Sundown with Assassin’s Eyes

I have been listening to a replay of “The 50 Essential Tracks” of Canadian popular music on the CBC lately.  This is a program from last spring which they are running again due to the lock-out.  Note about the link: the Canadian edition is further down the page. 

I disagree with a fair number of songs on the list, and especially “The Hockey Song” by Stompin’ Tom Conners, which is something like #13. Novelty songs do not belong on “Top 50” lists. They belong on juke-boxes in run-down restaurants in small northern Ontario towns.

I like “Four Strong Winds”– it’s a great song– but not quite enough to justify a listing in the top 15. It’s straining under the weight of that kind of honorific.

I liked seeing “Echo Beach” up there, along with “The Weight” (both of which should have been higher).

Yesterday, Gordon Lightfoot’s “Sundown” came in somewhere in the top 20. Here are some of the lyrics:

I can see her lying back in her satin dress
In a room where yah do what yah don’t confess
Sundown, you better take care
If I find you’ve been creeping ’round my back stairs

and

I can see her lookin’ fast in her faded jeans
She’s a hard-lovin’ woman got me feelin’ mean

And then he warns her again to stay away from his back stairs and his porch and his Juno awards.

Does this belong in anyone’s top 25? How exactly do you look “fast” in your faded jeans?

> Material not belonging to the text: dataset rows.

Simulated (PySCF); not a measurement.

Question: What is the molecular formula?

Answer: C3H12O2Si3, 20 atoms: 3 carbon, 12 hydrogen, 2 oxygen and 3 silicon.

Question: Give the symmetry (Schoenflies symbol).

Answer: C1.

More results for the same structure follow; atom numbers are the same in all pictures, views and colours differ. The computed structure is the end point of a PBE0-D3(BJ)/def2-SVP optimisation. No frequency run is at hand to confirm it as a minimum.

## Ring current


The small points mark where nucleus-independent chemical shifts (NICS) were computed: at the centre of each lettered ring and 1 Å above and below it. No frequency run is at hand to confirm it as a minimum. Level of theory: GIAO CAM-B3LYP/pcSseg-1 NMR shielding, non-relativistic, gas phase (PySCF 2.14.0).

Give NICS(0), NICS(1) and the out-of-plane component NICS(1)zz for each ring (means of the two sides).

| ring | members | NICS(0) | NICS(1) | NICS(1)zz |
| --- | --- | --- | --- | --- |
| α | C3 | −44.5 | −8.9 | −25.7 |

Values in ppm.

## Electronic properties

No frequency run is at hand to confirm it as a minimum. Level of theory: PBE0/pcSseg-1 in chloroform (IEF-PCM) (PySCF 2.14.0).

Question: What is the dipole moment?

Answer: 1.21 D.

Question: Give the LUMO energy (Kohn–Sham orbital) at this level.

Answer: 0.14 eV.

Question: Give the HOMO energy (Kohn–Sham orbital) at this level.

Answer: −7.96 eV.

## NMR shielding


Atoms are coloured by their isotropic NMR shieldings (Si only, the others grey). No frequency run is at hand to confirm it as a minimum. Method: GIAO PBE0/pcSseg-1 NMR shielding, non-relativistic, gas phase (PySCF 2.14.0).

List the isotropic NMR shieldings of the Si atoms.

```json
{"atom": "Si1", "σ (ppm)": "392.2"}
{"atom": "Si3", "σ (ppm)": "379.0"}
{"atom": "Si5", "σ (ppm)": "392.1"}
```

I think I understand what happens to the career of a singer-songwriter. You start out trying to write the best damn songs you can, about real people you know, and real experiences you had, and you strive to say something fresh and original. So Gordon Lightfoot writes five or six genuinely interesting outstanding songs (“Early Morning Rain”, “Sit Down, Young Stranger”, “Whispers of the North”, and “That’s What You Get for Lovin’ Me”) and a dozen or so pretty good songs. And then…

Then you become successful and famous. Everyone tells you you are great songwriter. And it’s time for some new material. And you’re strumming around on your guitar and you come up with a little riff and the word “Sundown” comes into your mind and you make it a chorus and then you add a few aimless verses and your producer adds some background instrumentation and vocals and presto, another hit.

Does Gordon Lightfoot actually know any “hard-lovin’ ” women who wear satin dresses and creep around his back stairs?  I’ll bet he doesn’t.  (Actually, he does– sort of: the song is allegedly about Cathy Smith, infamous for helping John Belushi leave this world.  Look it up.  I would offer that this does not remedy the use of cliché or the essential hypocrisy of the song: condemning a woman for her morals after sleeping with her. )

(I’ll bet he also had no intention of slipping away on that “endless highway” either.)

And what exactly does “hard-lovin'” mean? That she makes him pay up front?

This is the same woman The Guess Who ran into back in 1970:

Don’t you start coming around my door
Don’t want to see your shadow no more…

Come to think of it– this woman probably moved on to Malibu where she ended up at party with Bob Dylan:

There’s a woman on my lap, and she’s drinking champagne
She’s got white skin and assassin’s eyes

Yes Bob:  a “hard-lovin'” woman.

Bizarrely… Nana Mouskouri recorded a French language version of the song.


Update: 2014-08-19

Here’s what Gordy himself has
to say about the inspiration
for Sundown (>From Reddit, August 22, 2014:)
:

Well, I had this girlfriend one time, and I was at home working, at my
desk, working at my songwriting which I had been doing all week since I was on a roll, and my girlfriend was somewhere drinking, drinking somewhere. So I was hoping that no one else would get their hands on her, because she was pretty good lookin’! And that’s how I wrote the song “Sundown,” and as a matter of fact, it was written just *around* Sundown, just as the sun was setting, behind the farm I had rented to use as a place to write the album.

But that is not what the song is about at all.